Learning to feed yourself can be one of the most terrifying things. Am I about to give myself food poisoning? If I eat this too often will I end up with scurvy? How can I get the most nutritional bang for my buck? Why does this still taste like ass?
With Ode to My Pantry, learn to navigate a grocery store without having a meltdown in aisle three. Give a man a fish and feed him for a day, teach a queer to cook and stave off malnutrition for another semester.
It’s the holiday season where everyone’s jing-jing-jingaling to get together, crack open a carton of nog, hoist the aluminum pole and tie one on to forget the exams, exes and empty bank accounts that have plagued you this season. When it comes to party planning, there’s a tool worth having that’s almost as important as your corkscrew. Nope, I’m not talking about your bottle opener (because duh yours should have both), I’m talking about immersion blenders.

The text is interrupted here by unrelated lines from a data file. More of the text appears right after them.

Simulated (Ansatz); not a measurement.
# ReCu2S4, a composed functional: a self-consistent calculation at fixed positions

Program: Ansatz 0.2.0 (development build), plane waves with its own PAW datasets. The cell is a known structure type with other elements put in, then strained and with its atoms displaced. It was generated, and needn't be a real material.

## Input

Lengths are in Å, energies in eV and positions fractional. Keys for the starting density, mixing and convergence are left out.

This particular piece of kitchen gadgetry’s history is a bit easier to trace than say a fork or a whisk. Roger Perrinjaquet dreamed up this cooking propellor back in 1950 and patented the design as a Bamix, or battre et mixer. Could he have come up with a better portmanteaux? Probably.
Even though food processors, blenders and Magic Bullets seem to have the Market of Chopping Things into Tiny Pieces covered, my immersion blender’s still my BFF. Clean up takes little more than a quick blend in some hot, soapy water! Plus I can fit it in a drawer, tote it around and never have to worry about the aftermath of broken blender glass and hot soup. What, you don’t bring a blender to your sleepovers? Uh, maybe you’re not going to the right parties.
Souper Tasty Soups
I’m pretty sure everyone buys an immersion blender to make their way through the winter. Got a pile of squash? Bam, now you have a soup! Got a bunch of lentils? Now you have a lentil soup! Take a thing, boil a thing, blend a thing and it’s soup o’clock!
If you’re scared to add ER visits to your Christmas List to Santa, you can remove the molten soup-splash from your soup’s ingredient list. Take a paper plate that’s wider than your pot and cut a whole in the centre. Pop your immersion blender through the middle and the plate’ll protect you from molten hot splashes.
The go-to party companion has to be hummus. It’s vegan, customizable, delicious and really fucking cheap. The only way to improve on this already perfect treat is to make it mess-free.
Throw a can of chickpeas, lemon juice, garlic, salt and tahini into a jar and chase it down with your hand blender. Give it a few good swirls, dribble in some olive oil and you’re done in a matter of seconds without any extra bowls to clean! Do you prefer yours with lemon rind, pesto or roasted beets? Toss that in too. All you gotta do is throw on a lid, throw it in your bag and you’re ready to head out the door!
Preservative Free Dressings
I do love a basic vinaigrette, but sometimes I want something more than just vinegar and oil. You can use a quick zip of an immersion blender to emulsify your dressings or mayos in an instant, but you can also harness the power of pureed vegetables to keep your dressings together.
If you’re a fan of Japanese-style salad dressings, just make your own! Use the emulsive powers of pureed carrots, onions and ginger to carry the flavours of miso, sesame seed oil and rice wine vinegar. And plus fibre! Who doesn’t love extra fibre?
Hearty stews, gravies and creamy sauces all benefit from thickeners, which normally come in the form of a roux. This particular combination of flour cooked in butter holds onto several times its weight in liquid, but it also manages to hit the double whammy of dairy and gluten.
If you’re ever in the situation where you can’t reach for a roux, grab your onions instead. Saute until they’re softened, caramelized and sweet and throw it into your dish and blend your way to thickness.
If you get a meh bottle of red and want to turn it into an okay bottle, pour it into a decanter to let it breathe. The added oxygen lets aromas develop, but if you only have a few seconds as opposed to a few hours, give it 30 second spin first! Hyperdecanting is supposed to instantly aerate your wine, plus it’s definitely a cool party trick.